- The Washington Times - Tuesday, May 14, 2002

Laura Bush in Paris on Afghan mission
PARIS U.S. first lady Laura Bush arrived in Paris yesterday, embarking on a solo trip to Europe as President Bush's official representative to highlight U.S.-led efforts to rebuild Afghanistan.
Mrs. Bush's 20-year-old, camera-shy daughter, Jenna, disembarked behind two garment bags strategically held head high by a U.S. official.
Mrs. Bush opens her tour with a 25-minute formal address today to the Organization for Economic Cooperation and Development, where she will talk about the importance of education in building free and prosperous societies. The first lady said she would talk specifically about the need to educate women and girls in Afghanistan.

Nuclear whistleblower appears in Israeli court
JERUSALEM Nuclear whistleblower Mordechai Vanunu made a rare court appearance yesterday to request that secret documents from his trial be made public and to seek permission to meet with his British lawyers.
The gray-haired, tanned Vanunu arrived in court handcuffed and wearing brown prison garb. Vanunu, who is serving an 18-year prison term for treason, has spent several years in solitary confinement.
Vanunu, a former nuclear technician, was sentenced in 1988, two years after he gave the Sunday Times of London pictures of Israel's nuclear reactor near the Negev Desert town of Dimona.
Based on the pictures, experts concluded Israel had the world's sixth-largest stockpile of nuclear weapons. The CIA estimated more recently that Israel has between 200 and 400 nuclear weapons.

Pakistan pledges aid to tribal regions
KURRAM, Pakistan The Pakistani government promised $167 million yesterday for development projects in the backward tribal belt along the Afghan border, seeking to placate the area's pro-Taliban leaders as the U.S.-led war on terrorism spreads to their lands.
"We are giving them incentives for their cooperation with the Pakistani army and government," Lt. Gen. Ali Mohammed Jan Aurakzai, commander of the army's 11th Corps, told reporters after meeting with tribal leaders in Kurram.
Pakistani troops arrested more than 100 al Qaeda and Taliban suspects in Kurram last December as they fled relentless U.S. air strikes and a ground assault across the border at Tora Bora.
In recent weeks, U.S. special forces have joined Pakistani troops in an attempt to flush out al Qaeda and Taliban fugitives hiding in the tribal areas.

Spain convicts Basque terrorists
MADRID Spain's High Court yesterday convicted and sentenced 17 members or collaborators of the violent Basque separatist group ETA.
Among those sentenced was Inaki Bilbao, who received a 101-year term even though the maximum prison sentence one can serve in Spain is 30 years, court sources said. The other 16 sentences added up to 283 years.

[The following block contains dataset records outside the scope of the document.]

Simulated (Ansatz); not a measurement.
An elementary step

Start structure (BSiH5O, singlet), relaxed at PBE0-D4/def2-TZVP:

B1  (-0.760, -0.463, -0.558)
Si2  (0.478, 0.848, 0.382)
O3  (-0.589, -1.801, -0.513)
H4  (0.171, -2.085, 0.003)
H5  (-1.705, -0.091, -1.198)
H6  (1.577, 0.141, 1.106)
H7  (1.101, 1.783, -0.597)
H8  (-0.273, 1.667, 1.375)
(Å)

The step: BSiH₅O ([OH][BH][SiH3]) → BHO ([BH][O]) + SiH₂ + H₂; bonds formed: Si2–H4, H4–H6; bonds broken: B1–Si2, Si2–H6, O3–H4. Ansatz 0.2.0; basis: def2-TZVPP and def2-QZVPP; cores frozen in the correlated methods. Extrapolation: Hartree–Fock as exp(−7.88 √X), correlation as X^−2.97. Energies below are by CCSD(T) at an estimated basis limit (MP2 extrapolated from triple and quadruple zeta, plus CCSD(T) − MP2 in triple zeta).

7 killed in attack on Kashmir army camp
JAMMU, India At least seven persons were killed in an apparent suicide attack by militants who stormed an army camp in India's rebellion-torn state of Jammu and Kashmir today, police said.
The dawn attack coincided with the visit to New Delhi of U.S. Assistant Secretary of State Christina Rocca aimed at cooling tensions between nuclear rivals India and Pakistan.

Korean asylum-seekers to be moved
TOKYO Three North Korean asylum-seekers holed up in the U.S. Consulate in Shenyang in northeastern China are expected to be moved to Singapore, Japan's Kyodo news agency reported today, quoting a government source. They are likely to be taken to South Korea from there.